“All of this has happened before. All of this will happen again.”Battlestar Galactica, Peter Pan, and Ecclesiastes 1:9
It is not often that I quote the Bible, but when the Bible is validated by both Peter Pan and Battlestar Galactica, it has to be right.
In 1994, which may as well be back before the beginning of recorded history as far as people entering law school now are concerned, the Los Angeles Times ran an article written by Amiram Elwork under the following title, “‘Justifiable Paranoia’ Afflicts Lawyers, Psychologist Says.”
The article is about a professor who taught a course in a law school about what working in the legal profession was really like, and helped students plot a healthy course through the profession. It is worth reading, but you can get the general idea from the following excerpt:
“He told them about several studies that found attorneys suffer from depression and substance abuse at twice the national average. He told them associates often work 60-hour weeks to fulfill their billing requirements…
They will work in a politically charged, bottom line-oriented environment that will not leave time for the intellectual musing they enjoy in law school, he said. Their mistakes would be considered monumental.
He talked about the burnout, the disillusionment, the dissatisfaction, the lack of vacations and society’s general dislike of lawyers.”
So, apparently this was general knowledge back almost thirty years ago, and both the law schools and the profession have had more than enough time to work on fixing things. They haven’t.
So where are we today? I think that can be summed up by a cartoon that I came across the other day and which I would reproduce here if I were not justifiably paranoid about liability for copyright infringement. It featured a young man speaking to his parents and was captioned, “The plan….” The text says, “I’ve decided to go to law school, become a lawyer, then quickly realize it wasn’t what I wanted.”
In short, when it comes to lawyers being happy and healthy, we are not any further ahead than they were in 1994. Money still talks and sells an unrealistic dream to people entering law school. Many law school lemmings still follow the crowd and pursue the almighty dollar without much thought as to what the traditional path is doing to their physical and mental health. And the world goes on.

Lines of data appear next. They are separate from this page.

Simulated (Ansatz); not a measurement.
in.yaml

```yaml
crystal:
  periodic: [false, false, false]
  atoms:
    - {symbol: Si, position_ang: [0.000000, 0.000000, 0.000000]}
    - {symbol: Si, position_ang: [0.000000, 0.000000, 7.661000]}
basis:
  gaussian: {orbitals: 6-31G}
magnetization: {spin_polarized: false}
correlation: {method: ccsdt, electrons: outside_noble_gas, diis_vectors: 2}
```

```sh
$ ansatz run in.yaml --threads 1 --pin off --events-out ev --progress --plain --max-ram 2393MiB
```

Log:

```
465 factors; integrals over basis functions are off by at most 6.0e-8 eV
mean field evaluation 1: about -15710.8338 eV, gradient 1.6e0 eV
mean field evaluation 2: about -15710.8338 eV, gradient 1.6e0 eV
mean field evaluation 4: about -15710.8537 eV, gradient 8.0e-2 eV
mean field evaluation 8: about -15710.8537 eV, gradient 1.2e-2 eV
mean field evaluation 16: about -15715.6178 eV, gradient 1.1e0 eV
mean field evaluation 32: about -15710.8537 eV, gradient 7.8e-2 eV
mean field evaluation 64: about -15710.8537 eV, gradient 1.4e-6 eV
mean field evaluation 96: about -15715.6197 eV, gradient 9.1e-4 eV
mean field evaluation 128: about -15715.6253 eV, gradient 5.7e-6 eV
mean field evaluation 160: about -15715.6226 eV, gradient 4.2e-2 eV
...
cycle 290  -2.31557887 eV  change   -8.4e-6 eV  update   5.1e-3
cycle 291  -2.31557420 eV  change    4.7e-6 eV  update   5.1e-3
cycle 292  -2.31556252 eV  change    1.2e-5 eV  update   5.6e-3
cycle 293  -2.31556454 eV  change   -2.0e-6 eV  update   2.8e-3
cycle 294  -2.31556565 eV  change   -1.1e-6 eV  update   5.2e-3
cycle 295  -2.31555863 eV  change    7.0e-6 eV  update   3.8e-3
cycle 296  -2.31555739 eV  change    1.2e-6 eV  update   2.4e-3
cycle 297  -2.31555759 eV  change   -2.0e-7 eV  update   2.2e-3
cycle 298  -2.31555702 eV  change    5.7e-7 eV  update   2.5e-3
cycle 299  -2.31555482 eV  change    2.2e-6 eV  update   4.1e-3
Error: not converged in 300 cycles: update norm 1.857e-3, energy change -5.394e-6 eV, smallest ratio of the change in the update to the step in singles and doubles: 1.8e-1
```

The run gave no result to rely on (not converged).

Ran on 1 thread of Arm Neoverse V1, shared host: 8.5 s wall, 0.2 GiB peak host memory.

A young lawyer reached out to me recently and described himself as, “being new to the profession and already disillusioned.” I was glad to hear that, because it means that he is thinking about what he wants to do and who he wants to be. There is hope for him.
I have less hope for those of you who think that it is fine to allow the profession to sweep you along traditional paths towards overwork and more money than you need, because physical and mental illness only happen to other people.